B. All trash, refuse, and waste materials shall be stored in adequate containers and regularly removed from the premises. These containers shall not be visible to the general public and shall not constitute a health or fire hazard or nuisance to any Lessee.
C. No portion of the premises shall be used for lodging purposes.
D. Neither sidewalks nor walkways shall be used to display; store, or place any merchandise, equipment, or devices.
E. Lessee shall not install any curtains, blinds, shades, or screens on any window or door of the premises without Lessor’s consent.
COMMON AREAS:
A. Lessee and its authorized representatives and invitees shall use any roadway, walkway, or mall only for ingress to or egress from the stores in the shopping center. Use of the common areas shall be in an orderly manner in accordance with directional or other signs or guides. Roadways shall not be used at a speed in excess of ten miles per hour and shall not be used for parking or stopping, except for immediate loading or unloading of passengers. Walkways and malls shall be used for pedestrian travel only.
B. Lessee and its authorized representatives and invitees shall not use the parking areas for anything but parking motor vehicles. All motor vehicles shall be parked in an orderly manner within the painted lines defining the individual parking places. During peak periods of business activity, Lessor may impose limitations in all or parts of the parking area as to length of time for parking use.
C. During normal business hours, the use of the parking area shall be limited to customers, employees and vendors of the Lessees of the shopping center, and no others.
D. No person shall use any utility area, truck loading area, or other area reserved for use in conducting business, except for the specific purpose for which permission to use these areas has been given.

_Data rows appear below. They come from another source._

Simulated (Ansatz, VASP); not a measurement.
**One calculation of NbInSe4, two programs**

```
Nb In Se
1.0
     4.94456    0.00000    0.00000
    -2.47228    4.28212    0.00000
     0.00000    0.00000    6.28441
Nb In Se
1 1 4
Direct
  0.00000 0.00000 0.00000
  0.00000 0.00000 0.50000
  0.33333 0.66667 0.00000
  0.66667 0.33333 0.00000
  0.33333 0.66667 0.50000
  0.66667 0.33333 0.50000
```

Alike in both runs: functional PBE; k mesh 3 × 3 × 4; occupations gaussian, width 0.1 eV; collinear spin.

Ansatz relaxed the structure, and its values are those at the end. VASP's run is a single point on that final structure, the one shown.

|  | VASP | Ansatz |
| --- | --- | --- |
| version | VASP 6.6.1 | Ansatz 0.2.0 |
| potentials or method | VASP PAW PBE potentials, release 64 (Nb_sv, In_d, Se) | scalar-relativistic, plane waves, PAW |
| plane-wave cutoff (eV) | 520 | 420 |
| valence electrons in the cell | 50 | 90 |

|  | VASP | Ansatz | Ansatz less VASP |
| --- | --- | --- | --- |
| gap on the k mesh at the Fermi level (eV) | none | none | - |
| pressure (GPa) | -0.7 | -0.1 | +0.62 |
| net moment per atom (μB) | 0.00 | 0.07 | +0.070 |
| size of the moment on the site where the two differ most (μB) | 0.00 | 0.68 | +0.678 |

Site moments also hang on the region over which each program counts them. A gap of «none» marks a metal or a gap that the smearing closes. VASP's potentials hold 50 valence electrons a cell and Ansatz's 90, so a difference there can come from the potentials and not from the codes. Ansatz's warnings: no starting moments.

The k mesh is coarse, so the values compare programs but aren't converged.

E. Without the consent of the Lessor, no person shall use any of the common areas for:
(1) Vending, peddling, or soliciting orders for sale or distributing of any merchandise, device, service, periodical, book, pamphlet, or other matter;
(2) Exhibiting any sign, placard, banner, notice, or other written material;
(3) Distributing any circular, booklet, handbill, placard, or other material;
(4) Soliciting membership in any organization, group, or association, or soliciting contributions for any purpose;
(5) Parading, patrolling, picketing, demonstrating, or engaging in conduct that might interfere with the use of the common areas or be detrimental to any of the other Lessees;
(6) Any purposes when none of the business establishments in the shopping center is open for business;
(7) Discarding any paper, glass, or extraneous matter of any kind, except in designated receptacles;
(8) Using a sound device of any kind or making or permitting any noise that is annoying, unpleasant, or distasteful;
(9) Damaging any sign, light standard, or fixture, landscaping material, or other improvement or property within the shopping center.
The listing of specific prohibitions is not intended to be exclusive, but to indicate the manner in which the right to use the common areas solely as a means of access and convenience in shopping at the business establishments in the shopping center is limited and controlled by Lessor.